Monday 29 August 2011

The Photograph by Graham Clarke - A Review


I found the way this book was written very hard to read, and had been picking it up reading a few paragraphs and putting it down again.  This last week while our systems were down at work I had no excuse and read it through.

The first few chapters were particularly tough going, not that their content is uninteresting, I think it is more the writing style and the way the photograph through the book are analysed. 

For example take the ‘Overhead Crosswalk with Clock’ by Andre Kertesz in which some of the comments about this include:
“The builds are all encompassing but ambiguous, they are monumental presences but status remains on the surface.  The clock dominates as an icon of meaning but is also meaningless.  The rubbish, the car, the birds carry a weight of meaning never to be known”
Instead could Andre not have been trying to capture the street scene as it was to preserve a record of it.  Why do photographs have to have all these meanings behind them?  Why can’t we photography cities like this just as a record to show how they are in our lifetime, because it means something to us e.g. a route we travel frequently or just a favourite spot, something/somewhere we like.  Could it be by even saying this I’m showing how shallow I am?

If I look around my house at the photographs on display, it’s not because they have all these hidden depths, they simply mean something to me.  The display of family portraits, people that mean the most to me and that I want to keep close, holiday photographs that bring back special memories and finally the photographs I’m most proud of where I perhaps captured the scene the best I could on that day or I’ve managed to get a different take on a commonly photographed subject/place.
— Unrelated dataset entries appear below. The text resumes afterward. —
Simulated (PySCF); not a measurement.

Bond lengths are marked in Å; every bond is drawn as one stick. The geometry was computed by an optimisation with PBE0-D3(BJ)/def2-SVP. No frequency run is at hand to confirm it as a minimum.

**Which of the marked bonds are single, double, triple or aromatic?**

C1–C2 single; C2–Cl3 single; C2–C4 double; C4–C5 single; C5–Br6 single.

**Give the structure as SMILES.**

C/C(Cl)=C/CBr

Back to the book, the chapters I found of most interest was the photograph as fine art, the city in photography and landscape in photography.  Images that I particularly liked and would aspire to include Pool in a Brook by Eliot Porter and Peeling Paint on a Iron Bench by Ernst Haas.  Other favourites would be Bowery Mission Breadline by Lewis Hine which I find powerful because the way the men in the photograph still maintain dignity despite their situation.  Also Circle Line Ferry, New York, by Garry Winogrand, I like that the emphasis is on the people travelling on the ferry.